Get out the microscope, because we’re going through this poem line-by-line.
Lines 16-18
The lips of time leech to the fountain head;
Love drips and gathers, but the fallen blood
Shall calm her sores.
- As stanza 4 begins the mysterious force is personified again, this time with "lips." Yes, now the force has hands and lips. But this time, there's more. The mysterious force is named. We were right: it's "time."
- This stanza gets a little tricky. To start with, "time" is sucking at the fountain head like a leech. Gross. The mention of leeches makes us think of blood. This is no accident since blood shows up in the very next line.

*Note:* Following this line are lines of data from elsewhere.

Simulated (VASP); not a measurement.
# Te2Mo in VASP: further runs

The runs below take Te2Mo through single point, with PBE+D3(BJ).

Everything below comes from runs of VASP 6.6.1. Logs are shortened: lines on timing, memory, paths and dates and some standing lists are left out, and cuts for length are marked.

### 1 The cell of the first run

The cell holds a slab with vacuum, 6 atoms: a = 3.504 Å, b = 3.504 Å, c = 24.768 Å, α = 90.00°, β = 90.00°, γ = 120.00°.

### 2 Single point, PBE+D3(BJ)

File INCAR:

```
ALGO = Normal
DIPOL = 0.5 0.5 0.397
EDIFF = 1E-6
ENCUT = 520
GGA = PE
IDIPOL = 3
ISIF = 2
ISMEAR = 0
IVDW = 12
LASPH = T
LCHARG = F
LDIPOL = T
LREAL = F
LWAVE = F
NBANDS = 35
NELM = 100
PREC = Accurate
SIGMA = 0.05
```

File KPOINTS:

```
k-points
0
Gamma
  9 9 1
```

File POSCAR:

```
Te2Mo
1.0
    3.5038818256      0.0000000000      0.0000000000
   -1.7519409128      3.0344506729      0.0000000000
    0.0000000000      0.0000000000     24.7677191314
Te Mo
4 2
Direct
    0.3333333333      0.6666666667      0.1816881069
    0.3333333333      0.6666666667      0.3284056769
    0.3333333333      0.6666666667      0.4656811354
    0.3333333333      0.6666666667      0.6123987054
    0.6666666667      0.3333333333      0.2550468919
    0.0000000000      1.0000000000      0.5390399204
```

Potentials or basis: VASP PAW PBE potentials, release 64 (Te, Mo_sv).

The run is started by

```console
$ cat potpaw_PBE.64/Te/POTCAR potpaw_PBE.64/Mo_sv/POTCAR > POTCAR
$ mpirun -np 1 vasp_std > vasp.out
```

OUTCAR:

- If we imagine time drinking from a fountain and doing kind of a sloppy job of it, some water is going to be dripping down and pooling on the ground. But instead of water, it is love that drips and gathers. And then it turns to blood. Lost? You should be.
- Let's look at this another way.
- Water is a life-giving element. Fountains usually supply water. But this fountain is supplying love. Love is another life-giving element. It energizes, it inspires, it leads to life through procreation. Blood is a life-sustaining element, too. So water, love, and blood are all connected in a way. They are all essential elements to life. The force—time—is sucking them up, drying them up.
- Remember that stream the force dried up back in stanza 2 and the mountain spring that the force was sucking from? Those images represented youth and vitality, life, being drained by the force of time. The fountain head in stanza 4 also represents vitality and life (fountain of youth, fountain of life) and time is sucking it dry.
- The rhyme between "fountain" in stanza 4 and "mountain" in stanza 2 makes the connection between these two stanzas (and thus stanza 4's connection to youth and vitality) even stronger.
- The "her" in line 18 likely refers to time. It seems like time needs the blood, the love, the water to sooth her "sores." "Sores" echoes the time metaphor "wintry fever" from stanza 1. Someone might have sores if they were sick.
- It seems like time relies on youth and vitality to feel better. Time must devour, drink up, dry up youth and vitality in order to feel well.
Lines 19-20
And I am dumb to tell a weather's wind
How time has ticked a heaven round the stars.
- Refrain. Refrain. Refrain. Now, the speaker can't tell the wind about time's ultimate power.
- Thomas uses more personification, giving the wind the ability to hear. Shmoop doesn't imagine the wind is a very good listener, but that doesn't keep the speaker from wanting to explain how time is responsible for the universe.
- The description "ticked a heaven round the stars" seems a little odd. "Ticked" makes sense, like a ticking watch. We are talking about time, after all. What better sound or word than "tick"? But Thomas goes out of his way to draw our attention to the empty space around the stars rather than the stars themselves. Why?
- It could be because stars are concrete, tangible, knowable objects. Time, the force, is like that abstract, incomprehensible space between the stars. That's the real mystery—the universe that has no beginning and no ending. What else has no beginning and no ending? Time's up. The answer is time.
- It seems that Thomas wants to equate time with the incomprehensible universe.